More generally, the Biden administration never seemed to grasp the urgency of the cultural moment. It didn’t spend capital to ensure accountability for January 6; and it didn’t develop an actionable program to defend constitutional democracy globally and at home.
After the first debate, the former speaker of the House, Nancy Pelosi, finally mobilized against sleepwalking into electoral disaster. All credit to Vice President Kamala Harris who re-energized her party, and far exceeded my expectations on the campaign trail. But it was too late to develop a coherent and compelling message on the economy. Some of the blame for this muddle is due, I suspect, to the absence of a competitive primary which allows candidates and candidate teams to integrate message and perceptions of a candidate.**
Perhaps centrist Democrats have run out of steam altogether. Kamala Harris (who is 60) came of political age in the coalition and electoral map that Dukakis shaped. To simplify: this has turned into a coalition of the educated and professionals that value competent and corruption free government alongside acceptance of individual autonomy (a word I rarely use, but it seems apt here). That’s not nothing (and means a reservoir of talent to draw on), but when it fails to supply competence in the art of governing the bottom gives way.
Whatever happens next, at the moment contemporary liberalism (of the left, centrist, and right variants) does not speak convincingly to rural populations, the less educated, and the entrepreneurial classes. (The selection of Walz over Shapiro signals acknowledgment of some that.) Classical liberals have been marginalized among Republicans; and if Democrats cannot become competitive again in Florida, Texas, and Ohio — all states with complex economies and diverse populations — they will remain on the backfoot. And that assumes, somewhat optimistically, that free, fearless, and fair elections remain a thing Stateside (and in Europe).
It is my conviction that the emancipatory and growth potential of liberalism has not exhausted itself yet. In particular, liberalism offers modern society the ideal way to combine moral and self-interested aims at once. But to get there again, that will require, after a period of grief, organization and intellectual renewal. I hope to contribute to the latter in my days left.
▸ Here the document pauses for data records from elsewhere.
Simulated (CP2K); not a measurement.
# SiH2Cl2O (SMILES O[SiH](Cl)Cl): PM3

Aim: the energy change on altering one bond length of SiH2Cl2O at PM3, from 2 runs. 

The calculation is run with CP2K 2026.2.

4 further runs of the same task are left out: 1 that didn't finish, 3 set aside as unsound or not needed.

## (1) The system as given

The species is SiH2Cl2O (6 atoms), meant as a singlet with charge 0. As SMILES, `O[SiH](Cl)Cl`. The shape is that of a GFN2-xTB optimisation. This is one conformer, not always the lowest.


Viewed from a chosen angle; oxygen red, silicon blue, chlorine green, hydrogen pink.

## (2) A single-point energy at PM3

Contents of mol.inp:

* I am not competent to evaluate the merits of the administration’s signature achievement, the Inflation Reduction Act, but politically it must be judged a bust.
**But perhaps my own views on these matters are shaped too much by the long Obama vs Clinton primary context. Qua party, the Democrats got in this electoral pickle, first, by nudging Biden aside for Hilary Clinton back in the final years of the Obama administration, and, then, prematurely closing ranks in 2022/23 to protect Biden when insiders clearly knew about his declining abilities.